Laramie City Councilman Charles McKinney expressed concerns during the Laramie City Council’s Tuesday meeting with a change to city park rules that would make all parks closed from midnight-5 a.m. each night, saying it wouldn’t make a difference.
The proposed amended ordinance presented to Council would clarify the rules at the city’s parks, including a rule outlining the park hours. Assistant City Manager Todd Feezer said the updated rules were created and approved by the city’s voluntary Parks, Tree and Recreation Board in November and December.
The reasoning for the updated hours, Feezer explained to Council, was to try to prevent the trouble that can appear late at night.
“Far and wide, most of our vandalism occurs during these hours,” Feezer said. “We’d rather eliminate people from congregating in the parks at these times.”
However, Councilman McKinney expressed concerns repeatedly during the meeting that the proposed rule regarding closure times wouldn’t change anything, saying it “makes no sense” to him.
“My problem with this whole thing, just that one simple piece, is hey, we have a couple bad apples and we’re going to ruin it for everybody else in the city,” McKinney said. “I get that bad things happen after midnight, I understand, but we shouldn’t take away the right for somebody to go walk through the park.”
The intent behind the ordinance change wasn’t to be overreaching, Mayor Joe Shumway said, but instead was to make the parks safer by making it easier for the Laramie Police Department to enforce potential suspicious situations.
The police have the power to make arrests and give citations for suspicious behavior during any time of day, McKinney countered, regardless of park hours.
LPD Assistant Chief Robert Terry said the new rules would make it easier for LPD to enforce potential suspicious activity at night instead of reacting to vandalism the day after.
“There has to be a reason for me to contact somebody,” Terry said. “If there’s an ordinance that says you’re not supposed to be in this park from 12 a.m. to 5 a.m., there’s a violation of law there and that gives us a little bit more power.”
Feezer noted the rules and closure times are seen in other, similar communities, and the rules for city trails do not include the proposed closed hours.
Councilman McKinney asked why the trails through the parks would be considered open but the grass next to them wasn’t.
One thing Terry said the Council should keep in mind is police officers would use discretion and “common sense” to respond and talk to people in the parks before rushing to issue citations or make arrests.

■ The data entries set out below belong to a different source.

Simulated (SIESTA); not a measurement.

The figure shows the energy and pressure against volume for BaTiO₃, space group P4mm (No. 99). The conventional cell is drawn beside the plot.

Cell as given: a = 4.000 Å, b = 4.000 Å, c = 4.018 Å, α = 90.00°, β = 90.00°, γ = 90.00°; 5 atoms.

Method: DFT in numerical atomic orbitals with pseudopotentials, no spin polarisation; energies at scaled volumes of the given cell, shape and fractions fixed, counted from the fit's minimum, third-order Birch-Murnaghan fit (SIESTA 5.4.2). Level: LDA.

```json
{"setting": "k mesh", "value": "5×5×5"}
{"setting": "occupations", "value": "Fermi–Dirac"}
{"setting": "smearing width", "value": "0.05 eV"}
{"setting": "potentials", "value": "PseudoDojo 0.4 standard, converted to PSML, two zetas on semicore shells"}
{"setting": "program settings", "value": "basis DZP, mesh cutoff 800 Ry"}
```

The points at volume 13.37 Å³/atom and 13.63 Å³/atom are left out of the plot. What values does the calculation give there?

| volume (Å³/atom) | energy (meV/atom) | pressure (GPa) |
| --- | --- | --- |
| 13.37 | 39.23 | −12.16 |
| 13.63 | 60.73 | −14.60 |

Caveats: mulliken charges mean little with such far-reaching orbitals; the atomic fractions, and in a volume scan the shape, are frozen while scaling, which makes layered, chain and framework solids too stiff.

Councilman Paul Weaver noted most of the issues were stemming off one rule out of many other proposed changes, most of which were to clarify items or make them consistent. He added the city could possibly amend the controversial rule for the second reading to address issues like trails through parks and walking vs. loitering in the parks.
McKinney said the rule regarding park closure times was his main concern, and he would be “glad to support the rest of it.”
This was the first reading of the ordinance, with a public hearing scheduled for March 19. The first reading passed 7-2, with Councilmen McKinney and Weaver voting opposed.